Director of Site Reliability Engineering
Company | Stellar Development Foundation |
---|---|
Location | San Francisco, CA, USA |
Salary | $210000 – $310000 |
Type | Full-Time |
Degrees | |
Experience Level | Senior |
Requirements
- 3+ years of experience working as a Site Reliability Engineer
- 3+ years of experience managing an SRE team
- Strong track record of collaborating with dev teams at all stages of product development (design, development/CI, beta testing, production)
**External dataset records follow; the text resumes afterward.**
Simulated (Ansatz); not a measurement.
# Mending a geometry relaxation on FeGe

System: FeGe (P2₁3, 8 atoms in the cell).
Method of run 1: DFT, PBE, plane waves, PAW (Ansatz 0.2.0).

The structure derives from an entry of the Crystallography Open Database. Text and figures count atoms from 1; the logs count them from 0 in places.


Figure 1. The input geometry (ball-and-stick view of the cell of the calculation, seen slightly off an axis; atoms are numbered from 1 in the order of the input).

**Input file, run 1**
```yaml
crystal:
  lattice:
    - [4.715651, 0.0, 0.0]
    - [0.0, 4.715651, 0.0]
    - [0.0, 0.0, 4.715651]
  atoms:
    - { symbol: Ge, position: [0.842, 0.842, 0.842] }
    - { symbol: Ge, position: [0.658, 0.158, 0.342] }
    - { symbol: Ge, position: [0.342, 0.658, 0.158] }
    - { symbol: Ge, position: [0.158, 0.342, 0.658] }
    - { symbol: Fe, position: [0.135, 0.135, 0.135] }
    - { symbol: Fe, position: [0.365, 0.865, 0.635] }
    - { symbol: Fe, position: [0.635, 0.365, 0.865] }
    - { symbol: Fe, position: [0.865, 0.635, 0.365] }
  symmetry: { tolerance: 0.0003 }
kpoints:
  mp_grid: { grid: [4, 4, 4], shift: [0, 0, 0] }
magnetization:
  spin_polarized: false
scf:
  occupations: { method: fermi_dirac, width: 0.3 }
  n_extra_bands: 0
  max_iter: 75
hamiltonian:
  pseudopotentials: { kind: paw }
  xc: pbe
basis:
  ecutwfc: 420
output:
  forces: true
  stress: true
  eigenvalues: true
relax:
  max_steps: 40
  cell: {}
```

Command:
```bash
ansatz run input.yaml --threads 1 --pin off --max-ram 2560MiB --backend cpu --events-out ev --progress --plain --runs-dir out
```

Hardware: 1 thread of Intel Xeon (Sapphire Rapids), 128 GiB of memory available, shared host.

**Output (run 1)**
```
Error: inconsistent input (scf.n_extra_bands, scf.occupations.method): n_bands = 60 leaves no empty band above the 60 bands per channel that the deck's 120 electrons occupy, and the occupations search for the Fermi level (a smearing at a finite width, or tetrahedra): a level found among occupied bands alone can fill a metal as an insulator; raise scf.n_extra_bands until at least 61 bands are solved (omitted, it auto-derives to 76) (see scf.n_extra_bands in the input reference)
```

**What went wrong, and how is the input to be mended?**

- Strong track record collaborating on defining, measuring and driving improvements in KPIs
- Strong track record assisting teams during Root Cause Analysis and post mortems
- Designing and building out the infrastructure for large distributed systems
- Maintaining highly-available infrastructure
- Troubleshooting and understanding complex technical problems
- Using configuration Management or IaC tooling such as Terraform, Ansible, Puppet
- Building and maintaining infrastructure using Kubernetes
- Highly autonomous; able to find clarity in ambiguous circumstances
- Excellent communicator; comfortable working with remote team members
Responsibilities
- Establish a clear vision and mandate for the Site Reliability Engineering team
- Define the SRE team’s quarterly OKRs to best align with the company’s goals
- Define processes of collaboration between SREs and development teams throughout the software development lifecycle
- Define a career growth path for the SRE team, as well as coach and mentor individual contributors on the team
- Define and track metrics across engineering and help hold engineering teams accountable for their KPIs
- Coordinate priorities with other teams and areas of the organization
- Participate in sprint planning and execution, track progress and oversee day-to-day tactical decisions
- Design and build reliable systems, and infrastructure that is easy to use by software engineers
- Monitor and troubleshoot systems in production
- Define and participate in 24/7 on-call rotations alongside the team
- Mediate technical discussions and review PRs
- Jump in as needed with code fixes, troubleshooting and hands-on contributions
- Collaborate across the Stellar ecosystem, engaging with key partners and advising on their integration to set them up for success
Preferred Qualifications
- 3+ years of experience writing code in a major programming language
- You have worked on an open source project
- You have managed a distributed team
- You build things for fun in your spare time